Method for producing antenna components

Abstract

A method for producing internal antenna components for small radio devices. A radiator is supported by a flat-topped protrusion formed in a plastic blank—e.g., by pressing with a hot tool. The length of the protrusion sets the height of the planar antenna. The radiator and its conductors are formed by removing material from a conducting film attached to the top of the protrusion. A feed and a shorting conductor are formed as extensions of the radiator. Contacts are attached to the feed and the shorting conductor to connect the antenna component to the radio device. Elongated gaps made in the plastic blank around the edges of the protrusion can facilitate loosening of the component. A plurality of antenna components can be formed on a uniform plastic blank and placed in a common package. The method results in low manufacturing costs and quick production time.

Description

BACKGROUND OF THE INVENTION

The invention relates to a method for producing components suitable for internal radiators, particularly in small-sized radio devices.
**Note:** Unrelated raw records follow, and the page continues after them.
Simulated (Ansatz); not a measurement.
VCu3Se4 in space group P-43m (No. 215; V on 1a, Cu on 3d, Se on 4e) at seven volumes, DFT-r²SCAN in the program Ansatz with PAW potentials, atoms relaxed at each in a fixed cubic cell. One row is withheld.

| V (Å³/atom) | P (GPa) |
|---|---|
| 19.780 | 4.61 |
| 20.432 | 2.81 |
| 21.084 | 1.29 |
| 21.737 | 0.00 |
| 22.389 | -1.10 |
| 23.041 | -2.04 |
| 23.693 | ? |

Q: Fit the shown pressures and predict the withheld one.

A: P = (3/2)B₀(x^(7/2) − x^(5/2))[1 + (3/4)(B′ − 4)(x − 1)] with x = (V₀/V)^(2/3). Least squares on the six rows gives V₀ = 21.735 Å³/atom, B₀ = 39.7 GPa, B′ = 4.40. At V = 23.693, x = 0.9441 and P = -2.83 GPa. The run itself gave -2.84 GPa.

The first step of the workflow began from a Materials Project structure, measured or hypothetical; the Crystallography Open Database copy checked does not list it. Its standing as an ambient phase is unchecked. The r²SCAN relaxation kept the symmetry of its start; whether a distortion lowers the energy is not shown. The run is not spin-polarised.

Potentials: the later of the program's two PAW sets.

A growing number of different mobile phones and other small-sized radio devices are on the market for different telecommunication needs and for customers with different solvency. Regarding the price it is of course desirable that the device assortment extends as low as possible. The price of a device depends mainly on its manufacturing costs, which therefore must be forced low, particularly in cheap models.

This description depicts one possibility to reduce the manufacturing costs of a radio device, regarding the antenna. In practice the antennas located in small-sized radio devices have a planar structure: The antenna comprises a radiating plane and a ground plane in parallel with it. For instance in mobile phones a common way to make a planar antenna is that a dielectric support frame is formed by injection molding, and the radiating plane with its feeding and shorting conductors is made of metal sheet by cutting and bending. The support frame and the radiating plane are fastened to each other, and the resulting component is attached to a circuit board with the ground plane on its surface. Disadvantages of the method are the high costs required by the production line and the relatively long throughput time in the production. A simpler method is for instance to utilise printed circuit board techniques: a larger number of mutually identical radiator patterns are formed on a surface of a relatively large circuit board, and then the board is cut into pieces. Then the individual radiators are relatively cheap, as are their support mechanisms. However, the assembly of the antenna with its feeding and shorting conductors causes significantly high costs.

Usually a radio device as a whole is produced in a different place than its antenna component. In that case, by using known antenna manufacturing methods the antenna components are then packed one by one for the transport, which causes a significant extra cost.

SUMMARY OF THE INVENTION

The object of the invention is to reduce said disadvantages relating to prior art. The method according to the invention is characterised in what is presented in the independent claim 1. Some preferred embodiments of the invention are presented in the dependent claims.

The basic idea of the invention is as follows: In order to support a radiating planar element, or a radiator, a protrusion is formed on a planar plastic blank, for instance by pressing with a hot tool. The height of the protrusion is the designed height of the planar antenna. The actual antenna with its conductors is formed by removing material from a conducting film, which is on the plastic blank, or attached to the top of the protrusion. The feeding conductor and the shorting conductor of the antenna are formed as extensions of the radiator and located on a surface of the protrusion. Both to the feeding and to the shorting conductors is attached a contact in order to connect the antenna component later to a radio device. Elongated gaps can be formed at the edges of the protrusion, in the plane of the plastic blank, in order to facilitate the loosening of the component. A plurality of antenna components is formed on a uniform plastic blank, whereby the components can be finally placed in a common package.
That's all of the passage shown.